Yet again, another American city is engulfed in racial acrimony, antagonism and anger, and the thugs who have destroyed businesses and people’s lives have disappeared with no twinge of conscience. Officers’ lives have been endangered, people’s lives upturned, and for another extended period of time, people will remember Baltimore as yet another dysfunctional American city still mired in racial hatred and disharmony.

But it doesn’t stop there. People have attempted to give excuses, as if there could be any for this level of criminality. And the word that has been repeated again and again is “frustration.”

But we are all frustrated with life in America — Latinos, Muslims, middle-class whites. The list is long. And if we all were to vent our frustrations, as we saw in Baltimore, on other American cities, the fabric of this country would unwind, and we would no longer be justified in using the word “United” in our country’s name.

We adhere to America’s values because we believe in them, notwithstanding the injustices that continue all around us.

Overall, the black community deserves our praise for its response and the manner in which it has worked ceaselessly to limit further damage to this city. But what the black community needs to remember is that it cannot continue labeling itself as victims and allowing that to justify the economic malaise that afflicts its people.

The largest crime propagated in America is murder by blacks against blacks. If you wish to denounce police brutality against the black community, don’t live the life of a hypocrite and conveniently forget the slaughter being perpetrated against blacks by blacks all over this country. Drugs have destroyed black communities everywhere, and with that comes the necessary corollary of crime and self-inflicted murder.
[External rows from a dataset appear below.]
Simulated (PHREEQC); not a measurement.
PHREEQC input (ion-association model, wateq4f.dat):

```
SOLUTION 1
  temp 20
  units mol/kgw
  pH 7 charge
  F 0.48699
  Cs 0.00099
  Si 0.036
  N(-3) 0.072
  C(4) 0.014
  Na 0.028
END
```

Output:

So let’s mourn for Freddie Gray and work toward the necessary and difficult opportunities that allow members of the black community a chance for hope. But let us also remember that at the rate other ethnic groups are multiplying and taking over senior political leadership roles, the behavior of the black community in the future may not fall on the same politically correct ears that it does now. And unless there are major changes within the next 20 to 30 years, there will be such a political disconnect as to completely overwhelm the very community that has complained the most against everyone … but never against itself.

Rabbi Chaim Landau is president of the Baltimore Board of Rabbis.